Who is Callum Prentice I hear you ask, well it’s what I heard myself asking when I saw an article in, of all places, The Daily Mail : Watch the world’s ‘swarming’ flight paths in action: Beautiful multicoloured visualisation reveals air traffic across the globe.
So the answer as to who Callum Prentice is comes in the article :
The British-born developer currently works for 3D Virtual World Second Life in California and has released the code for his Flight Stream design, as well as his other interactive projects, on his website.
Then we land at the website, we finally find out who Callum Prentice is! Hurrah!
British bloke, in San Francisco via London, Singapore, Barcelona, and Hong Kong ● Second Life developer during the day since 2004 ● Enthusiastic WebGL hacker in the evenings ● Founder of Industrial Might and Logic Combat Robots ● Eager traveller ● Crossfit and indoor rowing aficionado ● Insanely happy husband and father.
As Callum has been at Linden Lab since 2004 he’s an oldbie, he’s been there for a long time, seen a lot of changes and I’m embarrassed to say that I don’t know what Callum Linden does. However it appears he was involved at some point in bringing HTML on a prim to Second Life. Callum has a strong interest in WebGL.
However back to his flight stream, as that’s what’s making the news :
The site was created as an ‘experiment to map many of the airline flights between world airports,’ explained Mr Prentice.
Tools on the site let visitors control the opacity of the individual flight tracks, change the size of the airports as well as adjust the speed of the animation.
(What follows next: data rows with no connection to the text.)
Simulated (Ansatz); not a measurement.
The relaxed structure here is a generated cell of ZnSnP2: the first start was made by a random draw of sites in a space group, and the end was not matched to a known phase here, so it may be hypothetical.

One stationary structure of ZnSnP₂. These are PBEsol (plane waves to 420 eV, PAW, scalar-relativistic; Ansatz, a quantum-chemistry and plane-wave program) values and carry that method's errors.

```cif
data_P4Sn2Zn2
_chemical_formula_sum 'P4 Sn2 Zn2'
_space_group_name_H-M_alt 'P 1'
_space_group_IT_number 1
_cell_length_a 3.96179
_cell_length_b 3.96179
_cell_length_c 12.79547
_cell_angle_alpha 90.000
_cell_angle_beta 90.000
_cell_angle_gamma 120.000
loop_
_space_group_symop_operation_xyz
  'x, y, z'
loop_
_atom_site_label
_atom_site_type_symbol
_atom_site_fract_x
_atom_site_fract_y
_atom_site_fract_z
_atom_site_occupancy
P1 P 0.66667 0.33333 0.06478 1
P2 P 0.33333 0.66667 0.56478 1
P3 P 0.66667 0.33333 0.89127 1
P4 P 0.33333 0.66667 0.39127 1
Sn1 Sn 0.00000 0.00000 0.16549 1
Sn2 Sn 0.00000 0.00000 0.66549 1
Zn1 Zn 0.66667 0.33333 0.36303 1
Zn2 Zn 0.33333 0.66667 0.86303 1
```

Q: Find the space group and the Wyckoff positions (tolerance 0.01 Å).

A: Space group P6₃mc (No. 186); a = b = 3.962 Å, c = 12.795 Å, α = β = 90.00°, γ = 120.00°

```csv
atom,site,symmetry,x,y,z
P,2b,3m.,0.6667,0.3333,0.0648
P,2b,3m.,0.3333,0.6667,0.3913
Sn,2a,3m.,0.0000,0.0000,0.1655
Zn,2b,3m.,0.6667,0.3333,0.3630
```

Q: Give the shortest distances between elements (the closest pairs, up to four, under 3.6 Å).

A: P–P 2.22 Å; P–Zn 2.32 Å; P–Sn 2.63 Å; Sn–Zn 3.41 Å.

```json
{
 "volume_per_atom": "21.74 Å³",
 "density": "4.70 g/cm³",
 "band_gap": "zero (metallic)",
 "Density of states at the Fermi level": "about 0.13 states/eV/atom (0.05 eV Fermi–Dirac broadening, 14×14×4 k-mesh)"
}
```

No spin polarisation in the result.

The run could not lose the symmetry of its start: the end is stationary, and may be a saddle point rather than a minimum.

The animation has been designed for desktop browsers, but Mr Prentice has also created a video for people on mobiles to be able to view the animation.
Mr Prentice told MailOnline the visualisation was just a hobby, and admitted that there is so much data around major airports, ‘it just blurs into a mess’, but the visualisation was fun to do and ‘looks pretty.’
However besides looking pretty, flight stream is fascinating as it shows just how many flights are in the sky.